DAR, mayor proclaim National American Indian Heritage Month
MADISON – Madison Mayor Troy Trulock joined the four area chapters of the Daughters of the American Revolution (DAR) in supporting November as Native American Indian Heritage Month.
Local DAR representatives joined Trulock for his signing of the city proclamation for the month’s observance.
In 1991, Congress passed Senate Joint Resolution 172 that authorizes and requests the U.S. President to proclaim November as “National American Indian Heritage” month, DAR public relations chairperson Nancy W. Van Valkenburgh said. In subsequent years, all presidents have made the proclamation.
“Madison County is the former hunting grounds for the Cherokee and Creek nations, even into the early 1800s. Many of their descendants still live here,” Van Valkenburgh said. “The DAR would like to see them honored in this area.”
Representatives attended the proclamation from the four local chapters, including Hunts’ Spring, Huntsville, Maple Hill and Twickenham Town. Patsy Battles Faulk, chairman of the DAR American Indian Committee, coordinated the recognition events, assisted by Penny Sumners, regent of the Twickenham Chapter.

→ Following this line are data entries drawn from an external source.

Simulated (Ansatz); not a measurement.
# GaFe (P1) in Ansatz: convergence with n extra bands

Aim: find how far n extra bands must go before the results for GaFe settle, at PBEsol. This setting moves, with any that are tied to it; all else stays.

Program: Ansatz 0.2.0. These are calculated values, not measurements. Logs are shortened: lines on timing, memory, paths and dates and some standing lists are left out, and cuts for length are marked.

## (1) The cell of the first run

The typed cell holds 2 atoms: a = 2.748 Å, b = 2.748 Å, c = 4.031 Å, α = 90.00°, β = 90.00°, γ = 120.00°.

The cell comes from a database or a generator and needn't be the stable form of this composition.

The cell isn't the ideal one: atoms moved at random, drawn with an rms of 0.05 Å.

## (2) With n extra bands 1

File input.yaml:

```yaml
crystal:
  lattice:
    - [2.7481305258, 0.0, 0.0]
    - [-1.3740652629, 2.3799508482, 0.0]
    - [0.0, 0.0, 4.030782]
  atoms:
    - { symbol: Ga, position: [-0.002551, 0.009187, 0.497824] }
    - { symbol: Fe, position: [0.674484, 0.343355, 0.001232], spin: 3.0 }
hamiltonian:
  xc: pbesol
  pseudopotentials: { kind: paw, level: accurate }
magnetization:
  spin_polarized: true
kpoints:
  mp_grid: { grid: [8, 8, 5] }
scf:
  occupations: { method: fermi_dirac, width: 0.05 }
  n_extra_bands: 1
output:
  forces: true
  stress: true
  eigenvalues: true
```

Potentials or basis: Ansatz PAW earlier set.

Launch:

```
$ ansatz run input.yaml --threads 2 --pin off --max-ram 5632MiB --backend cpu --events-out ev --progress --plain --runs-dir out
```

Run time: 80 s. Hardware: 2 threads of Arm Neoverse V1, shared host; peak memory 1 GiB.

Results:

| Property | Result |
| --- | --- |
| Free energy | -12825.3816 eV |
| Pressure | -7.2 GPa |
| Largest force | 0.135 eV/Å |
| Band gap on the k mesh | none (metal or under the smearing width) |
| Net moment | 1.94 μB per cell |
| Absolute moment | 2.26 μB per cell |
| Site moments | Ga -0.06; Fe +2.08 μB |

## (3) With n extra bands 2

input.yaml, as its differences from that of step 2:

In his proclamation, Trulock cited the influence of American Indians and indigenous peoples on the history and culture of the United States. “The contributions of American Indians have enhanced the freedom, prosperity and greatness of America today,” Trulock said.
“Native American Awareness Week began in 1976 and recognition was expanded by Congress and approved by President George Bush in August 1990, designating the month of November as National American Indian Heritage Month,” Trulock said.
Founded in 1890, The DAR has headquarters in Washington D.C. and is a non-profit, non-political volunteer women’s service organization dedicated to promoting patriotism, preserving American history and securing America’s future through better education for children.